Stuck on an issue?

Lightrun Answers was designed to reduce the constant googling that comes with debugging 3rd party libraries. It collects links to all the places you might be looking at while hunting down a tough bug.

And, if you’re still stuck at the end, we’re happy to hop on a call to see how we can help out.

Bulk upsert - duplicates ORM mssql

See original GitHub issue

Hello,

I am currently reflecting a MSSQL table and doing a bulk insert to it, my problem is that I need to check/avoid duplicates and I don’t know how to do it in SQLAlchemy syntax.

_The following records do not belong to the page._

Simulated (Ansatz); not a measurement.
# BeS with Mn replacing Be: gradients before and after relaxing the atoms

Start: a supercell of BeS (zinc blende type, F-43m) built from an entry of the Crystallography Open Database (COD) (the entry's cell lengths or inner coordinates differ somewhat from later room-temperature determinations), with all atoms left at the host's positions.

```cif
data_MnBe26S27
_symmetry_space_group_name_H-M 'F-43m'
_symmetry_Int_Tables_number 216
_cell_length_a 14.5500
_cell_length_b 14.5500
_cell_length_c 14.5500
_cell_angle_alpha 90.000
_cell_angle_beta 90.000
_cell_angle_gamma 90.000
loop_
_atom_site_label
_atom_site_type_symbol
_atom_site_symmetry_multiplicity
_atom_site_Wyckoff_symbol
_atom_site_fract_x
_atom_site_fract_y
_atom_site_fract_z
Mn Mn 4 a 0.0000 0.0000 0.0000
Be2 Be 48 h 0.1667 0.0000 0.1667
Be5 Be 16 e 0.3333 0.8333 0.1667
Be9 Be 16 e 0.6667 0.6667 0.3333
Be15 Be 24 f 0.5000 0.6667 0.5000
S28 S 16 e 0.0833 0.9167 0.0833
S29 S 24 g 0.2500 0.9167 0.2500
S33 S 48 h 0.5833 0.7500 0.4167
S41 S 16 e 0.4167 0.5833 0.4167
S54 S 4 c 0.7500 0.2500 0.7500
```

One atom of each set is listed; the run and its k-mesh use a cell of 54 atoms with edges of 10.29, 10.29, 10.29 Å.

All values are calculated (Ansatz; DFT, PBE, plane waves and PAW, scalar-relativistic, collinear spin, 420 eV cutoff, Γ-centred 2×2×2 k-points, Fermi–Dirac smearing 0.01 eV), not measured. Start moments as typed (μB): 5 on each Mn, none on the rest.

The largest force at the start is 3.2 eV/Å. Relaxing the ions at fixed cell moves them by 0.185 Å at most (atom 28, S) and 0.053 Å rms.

To give you some context, The SQL table is time series for a mortgage lender that contains 57 parameters including things such as “Loan ID”, “Observation date”,“Month on Book”, “Origination date”, “Interest rate”, etc. The clue to identify duplicates is in the “Month on book” since this can only have one row for each month after the “Origination Date” per “Loan ID”. Each Loan ID would have different “Origination dates” and “Observation date”, but the “Month on Book” encoding would be the same for every Loan ID.

For example:

Current date: March 2018

Origination Date: 30 Jan 2018

Observation Date: 30 March 2018

Month on Book: 2 (February would be “1” and Jan would be “0”)

Since the table in MS SQL is already populated I want to insert new rows, but only having one record of month on book (the encoded version of “Observation Date”) per LoanID (just in case someone runs the insert code twice, it doesn’t duplicate all the data)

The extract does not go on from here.